But I do remember that from nearly complete obscurity, Syrian golden hamsters became a veritable pet rage. The little critters were in every pet store, as well as in the pet sections of what were then called five-and-dime stores, which were sort of tiny Walmarts. I thought it phenomenal that a little rodent—a member of a group not particularly liked by people—could become so popular.
A dozen years later, golden hamsters still held pet appeal. I then was managing a pet distribution company in central Florida, and our hamster sales stood at about two thousand of the animals weekly. This was when hamsters of odd
colors were making their debut. We were able to offer a fair percentage of the unusual banded hamsters, which were snapped up by our customers.
I still find hamsters among the most endearing of rodents, and as they wander from place to place, cheek pouches full to overflowing with seeds and fruits, they remind me of Mr. Magoo, the myopic bumbling cartoon character who always seems to come out on top. How could one not fall for such an enchanting creature?
Dick Bartlett
Preface
(A Word for Parents)
Acquiring a hamster may be part of a purposeful act, or it may just happen.
Hamsters certainly have all the points when it comes to being cute, small, and furry, and they can be hard to resist. When you realize that their basic care isn’t all that complex or expensive, the temptation grows.

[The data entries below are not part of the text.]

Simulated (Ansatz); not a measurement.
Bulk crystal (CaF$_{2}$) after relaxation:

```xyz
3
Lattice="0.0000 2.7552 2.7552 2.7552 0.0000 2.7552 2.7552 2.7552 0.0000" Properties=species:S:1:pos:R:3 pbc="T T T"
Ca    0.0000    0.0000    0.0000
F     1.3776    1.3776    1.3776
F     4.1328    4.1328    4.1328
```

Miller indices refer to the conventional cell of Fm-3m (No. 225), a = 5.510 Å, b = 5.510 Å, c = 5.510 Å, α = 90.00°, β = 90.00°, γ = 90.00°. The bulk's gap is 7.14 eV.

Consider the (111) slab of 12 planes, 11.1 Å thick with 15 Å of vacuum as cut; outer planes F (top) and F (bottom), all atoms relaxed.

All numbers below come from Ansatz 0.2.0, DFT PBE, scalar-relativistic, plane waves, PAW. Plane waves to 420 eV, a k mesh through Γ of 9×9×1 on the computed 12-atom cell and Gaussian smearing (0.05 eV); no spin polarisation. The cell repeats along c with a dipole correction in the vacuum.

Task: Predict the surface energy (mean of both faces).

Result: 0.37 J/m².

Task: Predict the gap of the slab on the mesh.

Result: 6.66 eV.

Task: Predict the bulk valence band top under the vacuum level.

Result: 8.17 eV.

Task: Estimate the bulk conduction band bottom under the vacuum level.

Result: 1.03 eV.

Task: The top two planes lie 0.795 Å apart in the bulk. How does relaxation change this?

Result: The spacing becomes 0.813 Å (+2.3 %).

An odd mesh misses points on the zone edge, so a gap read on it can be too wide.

For many people, owning a hamster is part of being a parent, and part of helping a child learn responsibility. The first decision is not What kind of hamster do we want?
but rather Who is going to take on which part of this creature’s care?
Sometimes kids are just too young to regularly deal with set tasks. Once everyone agrees on which responsibilities belong where, you can proceed to the best way to acquire the new pet.
One way or another, either through your children’s friends, a neighbor, or a school project, a cage with a hamster appears on the kitchen table, rather like a conjuror’s trick. You regard the cage with faint surprise and a little bit of suspicion. Was I part of this decision?
you ask, although no one answers. Was I awake at the time?
There’s still no answer, nor do you expect one. You already know that hamsters are legendary for their prowess in reproduction, and you’re not fooled for a moment that the hamster in the cage before you has been in solitary confinement all its life, even if your child assures you it’s a male and could not possibly be pregnant. You rather expect to wake up early some morning to your kid’s delighted squeal, Fred had babies! Look!
What you may not expect is a litter size of twelve.
This book is designed to take some of the work out of hamster keeping and to make the process enjoyable. Hamsters are far more than short-tailed mice wannabes. Hamsters are actually a group of about two dozen related species, all lumped together under the term hamster,
like all dogs are lumped into the dog
group. Some types have a well-developed social environment, living cheerfully together in underground warrens they excavate themselves, and even live with other species. (A pika! C’mon in! There’s plenty of room!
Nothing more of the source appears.